Probabilistic Inference of Precise Spiking Motifs
Authors: Adrien Fois, Laurent Perrinet
Presentation type: Poster at SNUFA 2025 online workshop (5-6 Nov 2025)
Abstract
Neurons must detect and represent precise spiking motifs - structured, temporally patterned volleys of spikes - embedded within noisy activity. How they achieve this remains a fundamental question at the intersection of computational neuroscience and neuromorphic engineering. Conventional spiking models often rely on heuristic thresholds and nonlinearities, which capture some aspects of pattern detection but obscure the underlying computational principles.

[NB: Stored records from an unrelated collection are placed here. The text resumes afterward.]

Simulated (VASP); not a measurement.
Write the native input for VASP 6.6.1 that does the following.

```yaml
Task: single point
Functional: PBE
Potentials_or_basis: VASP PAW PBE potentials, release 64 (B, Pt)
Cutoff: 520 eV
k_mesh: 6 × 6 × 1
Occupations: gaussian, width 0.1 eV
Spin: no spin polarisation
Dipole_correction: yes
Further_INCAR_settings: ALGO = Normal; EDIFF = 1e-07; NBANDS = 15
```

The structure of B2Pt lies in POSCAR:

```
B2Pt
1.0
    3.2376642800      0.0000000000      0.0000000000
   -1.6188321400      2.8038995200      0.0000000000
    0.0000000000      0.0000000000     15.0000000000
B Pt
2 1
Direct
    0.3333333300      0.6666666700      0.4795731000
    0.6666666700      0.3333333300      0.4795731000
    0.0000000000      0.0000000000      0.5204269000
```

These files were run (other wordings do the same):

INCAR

We propose a generative model that treats spiking as probabilistic inference. Each output spike reflects an explicit decision about the likelihood that a motif is present, providing a direct and interpretable link between input statistics and firing probability. This formulation avoids ad hoc mechanisms and aligns naturally with established learning techniques.
Applied to the Spiking Heidelberg Dataset (SHD), the model achieves competitive accuracy with a compact architecture. More importantly, it offers a principled and transparent account of motif detection in spike trains. By combining statistical reasoning with spiking computation, this framework provides an interpretable building block for motif discovery, neural circuit analysis, and neuromorphic engineering.